The Paul clip featured in the video criticizes the Federal Reserve’s post-financial crisis policies designed to boost economic demand by keeping interest rates low. “People who have saved,” Paul says, “they’re being robbed.”

“Thinking of it as a religion is right. Nothing can shake these people’s faith in gold -- no matter what evidence you give them.”

- Dean Baker of the Center for Economic and Policy Research

The video argues that the U.S. decision to remove the dollar from the gold standard in 1971 would have generated mass inflation had the U.S. government not also conspired to ensure that oil was traded in U.S. dollars. The so-called petrodollar system, the theory goes, keeps demand for the dollar constant, which props up its value while preventing hyperinflation.

The video also asserts that all of this was a plot by “the Jews,” who used positions of leadership at the Federal Reserve to get the U.S. to do their bidding. “In this age, the seeds of corruption were sown by America and cultivated by the Jews,” the video states as images of former Fed chairmen Alan Greenspan and Ben Bernanke, both Jewish, appear on screen.

Historically, the specter of the subversive “Jewish banker” has been a ubiquitous feature of economic conspiracy theories.

“Trot out the usual suspects, and the usual suspects, over and over again, are the Jews,” said Goldberg, the Utah professor. “Faces we don’t know -- but these are the hidden hands, the puppet masters that control the world.”
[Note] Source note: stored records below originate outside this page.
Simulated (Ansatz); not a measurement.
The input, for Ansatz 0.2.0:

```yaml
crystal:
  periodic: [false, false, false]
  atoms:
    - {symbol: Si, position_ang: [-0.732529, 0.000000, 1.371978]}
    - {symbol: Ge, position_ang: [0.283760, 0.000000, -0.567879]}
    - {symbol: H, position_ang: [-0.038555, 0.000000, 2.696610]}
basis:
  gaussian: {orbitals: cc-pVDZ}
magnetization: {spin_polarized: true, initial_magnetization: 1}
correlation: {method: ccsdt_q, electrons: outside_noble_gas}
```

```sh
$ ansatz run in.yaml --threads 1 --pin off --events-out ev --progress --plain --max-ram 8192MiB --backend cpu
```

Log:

The video argues that the petrodollar system is designed to subjugate the other nations of the world by forcing them to export products to the U.S. and re-invest the dollars they earn from the exports in U.S. Treasury bonds. But the Islamic State also shares the belief of U.S. gold bugs that the system could come crashing down at any moment if those bondholders began offloading their Treasury bonds in a concerted campaign to weaken the dollar. The video quotes gold guru Jim Rickards to describe the scenario.

Unlike Rickards, who views the collapse of the dollar as a negative outcome, ISIS sees it as an opportunity to replace the dollar’s power with its own gold and silver currencies.

President Richard Nixon took the U.S. dollar off the gold standard in 1971.
President Richard Nixon took the U.S. dollar off the gold standard in 1971.
Str Old/Reuters

Not Actually How Modern Economics Work

The economic argument laid out by the Islamic State and the gold bugs does not hold up. Companies are free to trade oil in whatever currencies they want -- and in fact, many choose to buy and sell in euros. The vast majority of oil is traded in dollars not because of any secret diktat, but because companies and governments find it the most useful currency to do business with, thanks to the strength of the U.S. military and economy since World War II.

The dollar “just became the norm -- just like the English language,” Baker said.

Nor is there any law or treaty requiring China or the oil-producing Arab nations to hold on to the dollars they receive and re-invest them in U.S. Treasury bonds. They choose to do that because it is safe.

What is more, the strength of the dollar has always been a double-edged sword for the United States, since it makes U.S. exports less competitive. If some countries began trying to tank the dollar for strategic reasons, other nations would likely begin buying up bonds to prevent U.S. exports from dominating world markets.

Nonetheless, Yasir Qadhi, an Islamic theologian at Rhodes College in Memphis, Tennessee, suggests that someone in the Islamic State hierarchy finds the economic arguments for a gold standard compelling.

“It’s pretty clear that there are some people high up in their chain that have these ideas and now have an opportunity to implement them,” Qadhi said.

ISIS presents in its propaganda the gold dinar coin, which it claims to have minted.
ISIS presents in its propaganda the gold dinar coin, which it claims to have minted.
Al Hayat

So Does This Have Anything To Do With Islam?

The gold standard as proposed by the Islamic State diverges from the plans of Ron Paul, Ted Cruz and other American proponents. Unlike the American gold enthusiasts who would make paper currency redeemable for gold, the Islamic State claims to have made actual gold and silver coins the sole media for commerce in the areas it controls.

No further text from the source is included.